KAUF Smart Plug (PLF12)
w/ Power Monitoring
This classic home automation device can be used to switch on and off a device that plugs into a standard U.S. 120-volt wall outlet. Common usages include lamps, box fans, and Christmas lights. Power monitoring can let you know whether the plugged in device is running and how much electricity is being used.
- Runs ESPHome out of the box for 100% local control without flashing, soldering, or editing YAML.
- Connects natively to Home Assistant without going through a cloud connection or requiring a third-party App to setup or connect the plug.

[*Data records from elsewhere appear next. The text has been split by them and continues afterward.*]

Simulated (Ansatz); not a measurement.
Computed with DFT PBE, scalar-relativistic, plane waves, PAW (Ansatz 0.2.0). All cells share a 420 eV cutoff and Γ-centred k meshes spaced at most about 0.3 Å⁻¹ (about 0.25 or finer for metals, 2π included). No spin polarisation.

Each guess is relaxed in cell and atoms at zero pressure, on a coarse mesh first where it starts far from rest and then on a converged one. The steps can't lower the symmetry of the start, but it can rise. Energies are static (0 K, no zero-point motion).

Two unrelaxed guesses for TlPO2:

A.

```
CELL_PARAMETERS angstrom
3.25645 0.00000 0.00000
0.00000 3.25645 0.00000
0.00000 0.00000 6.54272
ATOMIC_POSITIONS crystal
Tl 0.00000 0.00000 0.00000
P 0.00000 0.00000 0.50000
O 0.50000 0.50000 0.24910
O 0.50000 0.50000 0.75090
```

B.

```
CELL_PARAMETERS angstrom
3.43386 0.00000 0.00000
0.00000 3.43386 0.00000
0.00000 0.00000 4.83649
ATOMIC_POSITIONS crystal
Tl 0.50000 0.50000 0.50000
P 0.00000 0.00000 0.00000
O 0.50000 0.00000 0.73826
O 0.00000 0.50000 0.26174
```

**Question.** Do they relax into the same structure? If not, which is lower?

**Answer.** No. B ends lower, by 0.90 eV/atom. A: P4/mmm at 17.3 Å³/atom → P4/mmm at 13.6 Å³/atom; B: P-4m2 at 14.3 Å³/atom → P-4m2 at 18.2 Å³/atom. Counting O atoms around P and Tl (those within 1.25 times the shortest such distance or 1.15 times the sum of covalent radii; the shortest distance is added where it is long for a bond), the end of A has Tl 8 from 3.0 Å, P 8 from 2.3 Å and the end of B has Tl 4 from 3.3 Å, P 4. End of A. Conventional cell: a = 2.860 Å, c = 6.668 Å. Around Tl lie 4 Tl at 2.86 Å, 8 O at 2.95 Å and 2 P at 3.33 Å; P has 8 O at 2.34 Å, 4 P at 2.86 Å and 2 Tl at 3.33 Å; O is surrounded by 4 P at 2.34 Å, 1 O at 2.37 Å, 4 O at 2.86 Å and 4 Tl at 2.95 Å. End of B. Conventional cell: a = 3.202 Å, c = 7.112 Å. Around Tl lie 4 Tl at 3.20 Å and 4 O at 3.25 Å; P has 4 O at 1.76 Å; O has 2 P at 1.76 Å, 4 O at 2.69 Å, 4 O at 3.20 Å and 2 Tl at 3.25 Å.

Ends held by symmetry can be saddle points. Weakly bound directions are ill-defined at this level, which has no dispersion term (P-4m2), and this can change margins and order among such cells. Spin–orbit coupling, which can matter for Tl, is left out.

- Reprogrammable with any ESP8266 compatible firmware if desired.
We recommend our GitHub readme for a description of all the configuration entities and more important information about our smart plug!
Hardware Version Note
This page is for the new plug model, PLF12. The PLF12 has its plug on the left side and button on the right side. The LEDs are within the button. Please ensure that you have the right plug before downloading updates from this page, as the updates on this page are not compatible with the PLF10 plug.
For information on our old plug, see the KAUF Smart Plug (PLF10) page.
- kauf-plf12-v2.02-update.bin.gz – The firmware bin file as compiled by ESPHome. Flash to update to the latest version. If you are trying to flash the plug by soldering wires onto the PCB, you’ll want to grab the .bin file from our Github page instead of the bin.gz linked here. MD5 sum: d5259e34de66abc04b35b6b308b9eaca
- PLF12 Manual.pdf – a PDF version of the manual included with the device.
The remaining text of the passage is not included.